3.2 Routing Architecture
The purpose of the routing structure is to connect several BMBs to form one logical memory, making them either deeper or wider than the native capability of the BMB itself. The routing structure also provides connectivity to the I/O.
The routing architecture for an FCM can be far more area-efficient than that of a general-purpose FPGA switching a similar number of wires for two reasons: First, since individual wires in the address and data buses are always connected or disconnected in the same way, only a single configuration bit is needed for programming a connection from one bus to another, whereas in an FPGA the number of configuration bits is equal to the number of wires. This represents a 10-fold saving in the number of address bus routing configuration bits for the 10-line address bus, and similar savings on the data bus. The second saving arises because complete flexibility isn't required in routing structure. Although we chose to implement a routing structure that gives the maximum number of logical memory configurations possible with the four BMBs described above, this does not require all possible connections between all physical memory buses. By restricting certain logical memories to particular I/O pads a much simpler global routing architecture is possible, as illustrated in Figure 5 [Ngai94].

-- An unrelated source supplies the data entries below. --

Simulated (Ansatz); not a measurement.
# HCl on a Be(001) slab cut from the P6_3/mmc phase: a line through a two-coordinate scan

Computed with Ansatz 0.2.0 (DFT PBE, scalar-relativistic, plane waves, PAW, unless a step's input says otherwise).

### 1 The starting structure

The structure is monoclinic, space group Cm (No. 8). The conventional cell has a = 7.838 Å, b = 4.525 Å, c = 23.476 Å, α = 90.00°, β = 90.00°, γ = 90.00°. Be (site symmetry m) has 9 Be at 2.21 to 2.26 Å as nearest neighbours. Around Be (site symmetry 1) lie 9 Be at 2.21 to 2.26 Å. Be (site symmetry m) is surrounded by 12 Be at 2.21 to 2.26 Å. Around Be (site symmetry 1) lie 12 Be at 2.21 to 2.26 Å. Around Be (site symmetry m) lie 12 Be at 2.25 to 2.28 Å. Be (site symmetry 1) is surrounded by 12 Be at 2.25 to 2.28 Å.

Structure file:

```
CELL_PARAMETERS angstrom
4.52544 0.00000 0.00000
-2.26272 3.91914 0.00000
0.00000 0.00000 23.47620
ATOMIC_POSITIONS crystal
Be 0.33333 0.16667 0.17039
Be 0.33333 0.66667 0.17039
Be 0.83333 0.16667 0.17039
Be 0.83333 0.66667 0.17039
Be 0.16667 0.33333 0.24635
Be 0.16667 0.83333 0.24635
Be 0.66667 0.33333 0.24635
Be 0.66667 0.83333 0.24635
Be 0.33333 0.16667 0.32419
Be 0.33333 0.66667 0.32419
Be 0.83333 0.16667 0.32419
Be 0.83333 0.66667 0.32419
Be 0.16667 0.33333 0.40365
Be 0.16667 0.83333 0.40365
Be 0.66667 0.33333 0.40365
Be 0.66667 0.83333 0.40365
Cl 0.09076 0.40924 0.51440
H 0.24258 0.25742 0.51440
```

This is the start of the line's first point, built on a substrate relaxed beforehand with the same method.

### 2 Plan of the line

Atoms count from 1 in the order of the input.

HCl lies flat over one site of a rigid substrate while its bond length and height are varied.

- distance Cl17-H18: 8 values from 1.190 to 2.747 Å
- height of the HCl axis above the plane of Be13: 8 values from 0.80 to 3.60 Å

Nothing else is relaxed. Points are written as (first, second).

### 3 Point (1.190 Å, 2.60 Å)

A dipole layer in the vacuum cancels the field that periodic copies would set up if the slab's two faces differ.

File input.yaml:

The solid circles in Figure 5 represent those switches that are closed when implementing a 4Kx1 logical memory. In this example, the address buses from all BMBs are connected together, as are all the data buses. Figure 5 also illustrates the Block Enable lines, which are used to select the appropriate BMB when more than one BMB is used to form a logical memory.
The total flexibility of an FCM is determined by the combined flexibility of its BMBs and the routing structure that groups the BMBs together. In total, 133 different configurations are possible, counting only the logical memory configurations which utilize all 4Kb of memory. Table 1 gives a partial listing of the 133 logical memory configurations, organized by the number of distinct logical memories.
FiRM is programmed using a 40-bit shift register chain that stores the configurations of the four BMBs and the routing structure.
4. Chip Status and Measured Performance
The FiRM chip has been fabricated using a 1.2 m double-metal CMOS technology. Figure 6 illustrates its floorplan and dimensions. This design is pad limited, requiring 14.70 mm2 for the inner core and 7.08 mm2 for the active area. The white space inside the pad ring was used to fabricate a separately bondable instance of the base 128x8 memory in order to measure the speed of the memory array, and so estimate the speed penalty due to the Field-Configurability. Figure 7 shows a microphotograph of the chip.
The tested chip is partially functional: the separately bonded memory works correctly, and the programmable address and data bus connections also function. Although some memory locations of the FiRM can be read and written reliably with particular test vectors, other memory accesses do not work correctly. At this point in the testing, we are unable to determine the cause of the problem. We are, however, able to measure the access time for the working test vectors.
The clock read access time (from rising edge of the clock until the data is valid) of the FiRM chip was measured at 40ns (under the tester load). The read access time for the separately bonded 128x8 memory was measured at 28ns using the same load. Therefore, the FiRM chip is 46% slower than the ASIC memory that it is based on.
In this paper, we have described the design of a full-custom field-configurable memory that combines the speed and density of the traditional SRAM design and the flexible structure of the FPGA.